The U.S. Department of the Treasury’s Office of Foreign Assets Control (OFAC) is known for imposing hefty penalties for violations of US economic sanctions, with individual violations amounting to up to US $295,141 or twice the value of the transaction, whichever is greater, per prohibited transaction, and overall penalties sometimes running into the hundreds of millions, or even billions, of dollars.

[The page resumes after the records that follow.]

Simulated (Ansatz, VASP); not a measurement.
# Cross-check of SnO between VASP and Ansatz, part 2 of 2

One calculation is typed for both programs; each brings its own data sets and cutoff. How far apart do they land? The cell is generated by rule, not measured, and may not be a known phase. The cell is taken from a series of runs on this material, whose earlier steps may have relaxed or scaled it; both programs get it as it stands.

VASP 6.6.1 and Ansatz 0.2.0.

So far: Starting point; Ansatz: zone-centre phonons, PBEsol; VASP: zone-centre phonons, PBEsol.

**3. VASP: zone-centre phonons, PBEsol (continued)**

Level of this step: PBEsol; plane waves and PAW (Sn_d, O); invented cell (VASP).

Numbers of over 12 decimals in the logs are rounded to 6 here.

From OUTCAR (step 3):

Despite this, OFAC historically has not provided much guidance for companies on the expected elements of an effective OFAC compliance program.  OFAC regulations do not specifically require a sanctions compliance program, but OFAC’s Enforcement Guidelines provide that OFAC will take into account the “existence, nature, and adequacy” of a company’s “risk-based” sanctions compliance program in deciding whether to impose a penalty and, if so, the amount of such a penalty.  Treasury has provided limited guidance directed specifically to financial institutions, but industry often found itself reading between the lines of OFAC’s enforcement actions for guidance. 

That has changed in recent months. In December 2018, Treasury Under Secretary for Terrorism and Financial Intelligence, Sigal Mandelkar, gave public remarks detailing specific elements that Treasury expects to see in an effective sanctions compliance program for all U.S. companies.  These include:

  1. Ensuring senior management commitment to compliance;
  2. Conducting frequent risk assessments to identify and mitigate sanctions-specific risks within an institution and its products, services, and customers;
  3. Developing and deploying internal controls, including policies and procedures, in order to identify, interdict, escalate, report, and maintain records pertaining to activity prohibited by OFAC’s regulations;
  4. Engaging in testing and auditing, both on specific elements of a sanctions compliance program and across the organization, to identify and correct weaknesses and deficiencies; and
  5. Ensuring all relevant personnel, particularly those in high-risk areas or business units, are provided tailored training on OFAC obligations and authorities in general and the compliance program in particular.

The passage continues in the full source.